Pricing Back to 2007 Levels in Six Top U.S. Apartment Markets

Pricing Back to 2007 Levels in Six Top U.S. Apartment Markets

Commercial News » North America Commercial News Edition | By Hortense Leon | October 4, 2012 8:00 AM ET

Home-community-wpcki.jpg The US apartment market is making a strong recovery. In fact, in six of the top markets, pricing has recovered to its peak-- reached in December 2007--or gone beyond it, according to Real Capital Analytics' Commercial Property Price Indices for second quarter 2012. The chart appears in RCA's US Capital Trends apartment report for August.   

The most significant thing about RCA's Commercial Property Price Indices, says Dan Fasulo, managing director at RCA, is that the top four markets--Boston, Seattle, San Francisco and Manhattan--are known for high tech and Boston has exceeded its peak pricing by 13%.

Although August can be a sleepy month for commercial real estate, this past August, sales of US apartment properties were $6.4 billion, rivaling May and June as the most active month this year, according to RCA, which only keeps tabs on properties worth $2.5 million or more.

Sales of garden apartment properties in August totaled $4.4 billion, up 76% year-over-year. while sales of mid and high-rise properties were down 26% year-over-year, according to RCA.

Still Hunter, III, senior vice president of investments at Marcus & Millichap in Ft. Lauderdale, says the reason that the sales volume for garden apartments was higher than that for mid and high-rise apartments "is that there are lots more garden apartments than mid and high-rise apartments  in the world."  There are fewer mid and high-rise apartments because rents need to be higher than for garden apartments since they are more expensive to operate, he says.

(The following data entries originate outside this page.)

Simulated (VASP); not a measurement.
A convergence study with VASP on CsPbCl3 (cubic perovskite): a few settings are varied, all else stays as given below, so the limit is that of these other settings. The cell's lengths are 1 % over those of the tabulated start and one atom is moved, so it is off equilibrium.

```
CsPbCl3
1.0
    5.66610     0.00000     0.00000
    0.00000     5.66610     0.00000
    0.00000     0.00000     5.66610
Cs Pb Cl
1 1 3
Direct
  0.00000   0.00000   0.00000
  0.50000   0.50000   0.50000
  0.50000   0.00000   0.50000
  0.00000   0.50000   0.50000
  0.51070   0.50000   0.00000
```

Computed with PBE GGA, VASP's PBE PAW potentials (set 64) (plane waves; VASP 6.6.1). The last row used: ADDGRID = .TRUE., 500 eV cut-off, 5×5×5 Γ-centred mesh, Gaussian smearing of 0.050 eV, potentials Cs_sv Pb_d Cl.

Nationally, cap rates in the apartment sector averaged 6.1% from May through August and average unit prices trended higher, although appreciation seems to have slowed during the summer months, according to RCA. With fewer trophy properties driving mid to high-rise volume and prices, average cap rates did go slightly higher in August.

In South Florida, "Class A multi-family properties can trade for a 4 cap, as high as a 6 cap for a B apartment asset and even a 9 cap for a low C asset," says Hunter. These cap rates are about the same as a year ago, although maybe slightly lower, but prices per unit have increased because there are higher rents, less vacancies, no concessions and ancillary income from apartment properties in South Florida, he says.

In South Florida, there are fewer distress sales in the apartment market, a greater demand for product and more favorable financing, which drives values, says Hunter. Most distressed deals have been worked through and for the ones that are still around, there is enough demand that they are no longer trading at a big discount, he says.

"I have a deal now called Lakeside Villas at Kendall, a 190-unit development, which was a failed condominium conversion," says Hunter. "The development, which is now stabilized, is in bankruptcy and will be sold at auction on October 9th for about $15 million, or $79,000 per unit, which is a market price," he says. The way that Hunter knows that he will get a good price? "There is a stalking horse bidder who will pay $14,250,000 for the whole development," he says. "A year ago, we had offers for millions less," says Hunter.

The rental market in South Florida is very strong, says Hunter. "Rents (in South Florida) will continue to grow as the economy improves although maybe not at the same pace," as over the last year or so.